I pay overtime after 80 hours on the
job each pay period, and that’s OK. False. Overtime must be figured according to
a fixed seven-day period. Most child care center owners believe
their workers should receive at least the minimum wage, $5.15
an hour, and some form of compensation if they work more than
40 hours a week. Many employers, however, don’t know how
to comply with the law in calculating hours worked and overtime.
According to the U.S. Department of Labor’s Wage and Hour Division, you
must count all hours worked during the “work week” and pay at least
$5.15 for each hour. For all time in excess of 40 hours in that week, you must
pay overtime, calculated at time-and-a-half.
A “work week” is a fixed seven-day period—Monday through
Sunday, or Wednesday through Tuesday, for example. You may decide what the
work week is, but once determined it must remain the same.
You also decide when to pay, whether once a week, every two weeks, or twice
a month. Regardless of the pay period, overtime payments must be based on the
work week. You are not permitted to average hours and pay overtime after 80
hours in a two-week period or 88 hours in a semimonthly (twice monthly) period,
for example. Each work week stands alone.
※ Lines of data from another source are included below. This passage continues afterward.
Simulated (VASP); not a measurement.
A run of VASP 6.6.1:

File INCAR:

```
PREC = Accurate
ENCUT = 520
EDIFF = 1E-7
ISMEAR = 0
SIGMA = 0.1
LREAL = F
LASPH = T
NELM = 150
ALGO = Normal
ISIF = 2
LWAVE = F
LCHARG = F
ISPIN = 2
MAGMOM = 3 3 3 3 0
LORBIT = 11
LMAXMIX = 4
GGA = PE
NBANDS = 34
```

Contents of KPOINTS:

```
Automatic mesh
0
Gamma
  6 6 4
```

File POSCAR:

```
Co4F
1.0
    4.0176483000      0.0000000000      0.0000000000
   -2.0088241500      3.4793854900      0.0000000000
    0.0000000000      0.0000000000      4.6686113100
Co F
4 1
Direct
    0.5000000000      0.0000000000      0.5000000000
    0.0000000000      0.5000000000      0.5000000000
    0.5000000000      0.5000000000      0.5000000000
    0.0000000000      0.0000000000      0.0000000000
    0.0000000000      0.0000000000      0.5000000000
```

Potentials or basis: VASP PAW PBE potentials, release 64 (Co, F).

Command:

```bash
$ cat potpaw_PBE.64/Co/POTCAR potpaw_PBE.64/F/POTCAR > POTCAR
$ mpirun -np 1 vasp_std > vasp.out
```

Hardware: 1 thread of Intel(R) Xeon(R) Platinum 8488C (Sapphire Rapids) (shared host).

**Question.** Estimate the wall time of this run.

I pay the tuition expenses for state-mandated
training for all my employees, so I don’t owe them additional money for
their time. False. The hours an employee spends in state-mandated
training must be counted as work time, even though the employer
pays the cost of training.
Just because the employee attends a workshop away from the center does not
mean that time spent there is not work time. The employee must be paid at least
the minimum wage, and if workshop time results in an excess of 40 hours that
week, the employee must receive overtime as well.
One option to avoid paying overtime is to give the employee time off in the
week of the workshop to make up for the time spent in the workshop. You must
be careful, however, in counting all hours and verifying that the employee
has been paid minimum wage for the week.
Consider this example: Carla, a full-time caregiver who earns $5.50 an hour,
has been told to take off four hours Friday afternoon to attend a four-hour
workshop on Saturday. She is expected to pay the $35 workshop fee out of her
own money. Her paycheck for the week is $220 ($5.50 times 40 hours).
Even though Carla gets time
off, her pay violates the minimum wage provisions of the law. The $35 fee decreases
her wages for that week to $185 ($220 minus $35), which averages out to $4.63
an hour ($185 divided by 40). The employee is due at least an additional 52
cents an hour ($5.15 minus $4.63) to meet minimum wage. In this example, the
employee is due $20.80 (52 cents times 40 hours).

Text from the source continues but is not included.